White House Chief of Staff Susie Wiles, and Chairman of the Joint Chiefs of Staff Dan Caine sit in the Situation Room as they monitor the mission that took out three Iranian nuclear enrichment sites, at the White House on June 21, 2025 in Washington, DC. According to the Pentagon three of Iran’s nuclear sites sustained “severe damage” from the U.S. strikes.
In this handout provided by the White House, White House chief of staff Susie Wiles, and Chairman of the Joint Chiefs of Staff Dan Caine sit in the Situation Room as they monitor the mission that took out three Iranian nuclear enrichment sites, at the White House on June 21, 2025 in Washington, DC. (Photo by Daniel Torok/The White House via Getty Images)

“General Caine is detail-oriented and ruthlessly focused on carrying out President Trump’s military objectives,” Vance said in a statement to the Wall Street Journal. “After about two months on the job, General Caine helped oversee a series of incredibly precise airstrikes that resulted in zero American casualties and the obliteration of Iran’s nuclear capabilities. I think the best way to judge his job performance is by its results, and America is safer and stronger thanks to the successful operation he oversaw last weekend.”

While he has played a primary part in explaining the mission, his role as an apolitical and active-duty military officer has put him in a difficult position as he has stood alongside Defense Secretary Pete Hegseth at two somewhat contentious press briefings this week.

Joint Chiefs Chairman Gen. Dan Caine watches a test video of the ordinance used in the attack on the Iranian Fordow Fuel Enrichment Plant during a news conference at the Pentagon, Thursday, June 26, 2025, in Washington. (AP Photo/Kevin Wolf)

During the first of those briefings, last Sunday morning, Hegseth projected an air of certainty over the strikes’ success and the level of damage caused, while Caine was more cautious in his language.

Hegseth called it “an incredible and overwhelming success,” which was in line with the president’s public comments, while the Joint Chiefs of Staff chairman said, “It would be way too early for me to comment on what may or may not still be there.”

His unwillingness to discuss the level of damage stood out in comparison to Hegseth’s projection of confidence that “Iran’s nuclear ambitions have been obliterated.”

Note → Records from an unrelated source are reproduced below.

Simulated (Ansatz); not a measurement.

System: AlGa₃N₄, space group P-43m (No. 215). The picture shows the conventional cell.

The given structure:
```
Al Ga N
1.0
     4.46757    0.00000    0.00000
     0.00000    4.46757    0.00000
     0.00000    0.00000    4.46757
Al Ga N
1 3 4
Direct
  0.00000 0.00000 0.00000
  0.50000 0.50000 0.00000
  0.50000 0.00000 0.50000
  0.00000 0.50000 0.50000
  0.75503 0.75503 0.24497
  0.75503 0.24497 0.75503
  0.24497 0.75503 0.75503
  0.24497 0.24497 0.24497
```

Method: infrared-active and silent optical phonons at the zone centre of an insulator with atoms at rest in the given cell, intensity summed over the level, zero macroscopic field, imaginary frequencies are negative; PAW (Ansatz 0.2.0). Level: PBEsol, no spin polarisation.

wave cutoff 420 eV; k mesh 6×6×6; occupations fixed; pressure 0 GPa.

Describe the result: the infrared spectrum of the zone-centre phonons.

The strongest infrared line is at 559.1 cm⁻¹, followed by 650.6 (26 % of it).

Between then and the second briefing, which occurred on Thursday morning, a preliminary assessment from the Defense Intelligence Agency was leaked to the media and raised doubts as to whether Hegseth and Trump had accurately described the level of damage done in the attack.

As the defense secretary and Joint Chiefs of Staff chairman stood in the Defense Department’s briefing room on Thursday morning, Hegseth used his opening remarks to criticize the media extensively, including claiming it is in the media’s “blood to cheer against Trump.”

Hegseth tore into specific outlets, including his former employer, Fox News, CNN, and MSNBC, and the Pentagon press corps broadly for its coverage of the DIA report. An investigation is underway to find out who leaked the intelligence.

The secretary claimed that the leaker provided a selective portion of the report to multiple outlets to portray the strikes negatively and hurt the president.

After Hegseth wrapped up his opening comments, Caine provided a detailed explanation of how the 30,000-pound Massive Ordnance Penetrator bomb worked, which the U.S. military used to bomb two of the three Iranian nuclear facilities targeted in the operation.

He did not weigh in on Hegseth’s criticism of the media, sticking solely to the details of the planning of the operation, the attack, and the subsequent attack on the United States’s Al Udeid Air Base in Qatar.

At one point, Caine was asked if he would agree with the president and secretary’s use of the word “obliterated” to describe the destruction, to which he said the Pentagon doesn’t “do [battle damage assessments],” before the secretary took another shot at the media.

“So, you bring the chairman here, who’s not involved in politics, he doesn’t do politics, that’s my lane to understand and translate and talk about those types of things. So, I can use the word obliterated. He could use defeat, destroyed, assess, all of those things,” Hegseth said. “But ultimately, we’re here to clarify what these weapons are capable of, which anyone with, you know, two ears — two eyes, some ears and a brain can recognize that kind of firepower with that specificity at that location and others is going to have a devastating effect.”

Caine denied ever feeling pressure from the president or secretary to change his assessment.

“That one’s easy, no. No, I have not. And no, I would not. My job as the chairman is to offer a range of options to the president and the National Command Authority, to deliver the risks associated with each of those and then take the orders of the National Command Authority and — and go execute them,” he said.

After the briefing, Trump declared it was “one of the greatest, most professional, and most ‘confirming’ News Conferences I have ever seen!”

Former White House coordinator for the Middle East Brett McGurk said Caine’s briefing was “really important and just worth studying because he went through a lot of information that until now would have been classified.”

Democratic political strategist David Axelrod said Caine “deserves our admiration for the professional and credible manner in which he has briefed on the Iran mission, Sunday and today,” while Hegseth, he said, “deserves another cookie from the boss for his unhinged, attack dog antics, berating the media for reporting facts he himself acknowledged.”

DAN CAINE PRAISES OFFICERS WHO STARTED FORDOW OPERATION PLANNING 15 YEARS AGO

Trump nominated Caine to be his senior military adviser to replace Chairman Gen. Charles Q. Brown Jr., though the president had long touted Caine’s role in the military’s defeat of the Islamic State.

Trump has frequently retold a story, which Caine denied during his confirmation hearing, that the two met in December 2018, when Caine was the deputy commanding general of the Special Operations Joint Task Force in Iraq. Per Trump’s retelling, Caine told him the military could defeat ISIS in a matter of weeks, offering a much shorter time frame than those given by the president’s advisers, and put on a MAGA hat.

“I have never worn any political merchandise,” Caine told the Senate Armed Services Committee during his nomination hearing.